Oct. 7, 2009

I was sitting down at my computer the other day, staring at the login screen, and I began to wonder, why do I play WoW?  While I initially started playing because a friend suggested it to me, over the past 4, almost 5, years I’d say 90% (if not higher) of what I do is solo play.  I do enjoy the occasional raid, when time allows it, but that is such a rare part of my playtime it hardly counts.  So, in this realm of Massively Multiplayer Online Role Playing Game, what is it about WoW that keeps me, an essentially solo player, coming back?  Well, I thought about that.  Part of it is the ease at which I can come and go.  I can come on a fish for a bit, or do a daily or two.  I can run an alt around.  Many, many, many things that you can do in what amounts to a pretty sporadic playtime.  But that wasn’t it.  At least not entirely.  I continued down this path a bit more.  I think at the most basic level, it’s the guild interaction.  I’m playing with friends…even when I’m off in some other zone by myself.  For me, most times WoW is a single-player RPG with an integrated chat client.  And I like it like that.  I’ve tried just about every other MMO out there at one time or another.  I come back to WoW because that’s where my friends are.

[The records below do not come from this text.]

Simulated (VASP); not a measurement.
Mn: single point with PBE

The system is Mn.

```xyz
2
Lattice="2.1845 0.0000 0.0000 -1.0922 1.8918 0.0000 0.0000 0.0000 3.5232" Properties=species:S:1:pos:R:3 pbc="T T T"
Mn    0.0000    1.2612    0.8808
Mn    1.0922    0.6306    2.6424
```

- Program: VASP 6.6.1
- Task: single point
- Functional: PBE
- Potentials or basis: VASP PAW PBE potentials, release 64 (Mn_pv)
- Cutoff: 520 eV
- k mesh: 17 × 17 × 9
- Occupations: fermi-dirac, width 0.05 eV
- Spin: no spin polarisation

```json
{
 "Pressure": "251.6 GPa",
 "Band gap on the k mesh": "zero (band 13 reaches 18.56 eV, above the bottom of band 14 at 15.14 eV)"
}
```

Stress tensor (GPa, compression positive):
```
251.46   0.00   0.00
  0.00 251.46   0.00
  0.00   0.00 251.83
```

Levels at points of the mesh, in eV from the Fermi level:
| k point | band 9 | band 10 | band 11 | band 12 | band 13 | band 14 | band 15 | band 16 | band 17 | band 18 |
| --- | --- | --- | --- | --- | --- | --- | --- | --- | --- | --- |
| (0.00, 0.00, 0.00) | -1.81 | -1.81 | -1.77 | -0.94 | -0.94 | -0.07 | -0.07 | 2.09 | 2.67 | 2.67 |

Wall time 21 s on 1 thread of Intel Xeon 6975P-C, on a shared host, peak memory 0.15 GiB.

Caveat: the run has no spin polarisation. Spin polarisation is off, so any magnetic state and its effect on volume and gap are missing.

This introduces another problem, though.  My friends are all over the place.  While my home is Area 52, I have friends on Sen’Jin, Thrall, Cenarion Circle, Llane, etc.  I tried playing on multiple servers once.  It cost me a lot of money.  I ended up moving all my toons to the new server…then back again.  Don’t want to do that again.  So I swore off multi-server living.  Yesterday I created a toon on Thrall to harass a friend.  I plan on doing this for some other servers too.  Giving it another go.  While I don’t see any of them taking me away from my home on Area 52, I do have to admit some concern.  So I ask you multi-server folk.  How do you do it?